When a British 17-year-old, Nick D’Aloisio, sold an app to Yahoo for $30 million this March, Staples students and teachers questioned the potential that their future may or may not hold.
“I honestly want to start learning how to program now,” said Taylor Jacobs ’14 after hearing about the lucrative sale of D’Aloisio’s Summly news app. “If someone asked me the first step I would have to take to create an app, I would have no idea. Maybe I should.”
In the past, many students have made programs in the class Computer Programming or during their free time. However, the only app to be used by a majority of Staples students is Eric Lubin’s ’12: myStaples. This app gives students the ability to view the schedule for the day, get on Blackboard, see the lunch rotation, and write down homework.
Lubin is motivated by the 17-year-old’s success. “The smartphone market is really becoming a place where anyone, with the right ideas, can innovate and make a huge difference and capture a huge audience, as everyone is constantly on their mobile devices throughout the day,” he said.
David Scrofani, a teacher of Computer Science at Staples, says that although it is unlikely that many students will find as much accomplishment as D’Aloisio, every student should learn how to program.

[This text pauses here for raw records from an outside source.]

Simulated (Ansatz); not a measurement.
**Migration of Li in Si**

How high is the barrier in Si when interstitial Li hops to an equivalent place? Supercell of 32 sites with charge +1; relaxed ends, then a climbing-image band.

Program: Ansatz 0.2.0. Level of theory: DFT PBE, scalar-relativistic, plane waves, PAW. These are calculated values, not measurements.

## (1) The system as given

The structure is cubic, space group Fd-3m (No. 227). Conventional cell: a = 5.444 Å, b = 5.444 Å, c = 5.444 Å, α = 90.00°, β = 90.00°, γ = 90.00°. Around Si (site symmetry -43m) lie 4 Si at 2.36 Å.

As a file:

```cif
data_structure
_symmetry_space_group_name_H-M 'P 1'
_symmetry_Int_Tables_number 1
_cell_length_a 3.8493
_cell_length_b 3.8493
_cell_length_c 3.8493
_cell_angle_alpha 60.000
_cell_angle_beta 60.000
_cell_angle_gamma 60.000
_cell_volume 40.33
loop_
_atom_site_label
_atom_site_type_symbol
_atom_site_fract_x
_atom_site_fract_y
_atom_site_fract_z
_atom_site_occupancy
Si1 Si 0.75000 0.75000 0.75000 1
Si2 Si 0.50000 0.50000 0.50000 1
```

“This is not because it will provide them with the opportunity to write million dollar apps to sell to Facebook, but because they won’t be literate in this century if they can’t program,” said Scrofani. “In some countries students learn a computer programming curriculum starting in third grade! How can we compete with that if we barely have a few offerings in high school?”
With the 2025 initiative beginning to take action, Scrofani urges students and administration to include programming in the curriculum. What better critical thinking is there than creating an app from scratch and making it applicable to the world?